Unfortunately Ted's attempt at going undercover is about as effective as a water barrel (or the middle bush, or the West Midlands). Not only does the government agent assigned to the case quickly figure out who he is, but Ted fails to realize that when you're a prominent researcher within a very narrow field, there's a good chance your peers will recognize you...especially if you put your picture on the cover of your book (which Prof. King owns). Still, no one seems to mind Ted's deception.


Most of what ensues follows the usual schlocky routines. There's mumbo-jumbo about activating hydrogen isotopes and death rays, there's a forced romantic subplot between Ted and the daughter, and there's a monster that's basically just some guy in a silly costume à la Attack of the Giant Leeches. If you can't guess how this ends, right down to the vapid moral epilogue, then you haven't seen many of these movies.

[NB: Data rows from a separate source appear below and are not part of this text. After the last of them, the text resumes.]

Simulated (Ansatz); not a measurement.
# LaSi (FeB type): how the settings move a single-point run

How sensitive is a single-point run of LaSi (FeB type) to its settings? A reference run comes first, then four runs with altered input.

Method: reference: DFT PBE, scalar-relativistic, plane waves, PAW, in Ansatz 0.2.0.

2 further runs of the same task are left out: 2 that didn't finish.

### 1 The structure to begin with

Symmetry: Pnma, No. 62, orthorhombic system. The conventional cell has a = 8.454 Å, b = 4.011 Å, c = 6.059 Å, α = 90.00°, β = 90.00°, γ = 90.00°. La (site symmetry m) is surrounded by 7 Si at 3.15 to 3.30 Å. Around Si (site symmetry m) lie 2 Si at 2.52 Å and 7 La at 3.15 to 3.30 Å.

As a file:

A small saving grace is the professor's secretary, Wanda (Helen Stanton), a sad-eyed, sour-faced Debbie Downer of a woman who's in an amusingly abusive relationship with...well, pretty much everyone in the movie. Almost every word directed toward her is unkind or menacing, and it's not really clear why, but she certainly looks the part of the perennial doormat.


Anyway, there's no reason to watch The Phantom from 10,000 Leagues, unless you have a thing for bullet bras, hilariously futile attempts to shoot day-for-night, and/or men who wear suits when they go boating.



But at least it's not excruciatingly dull, and people get burned up, blown up, and Britney'd.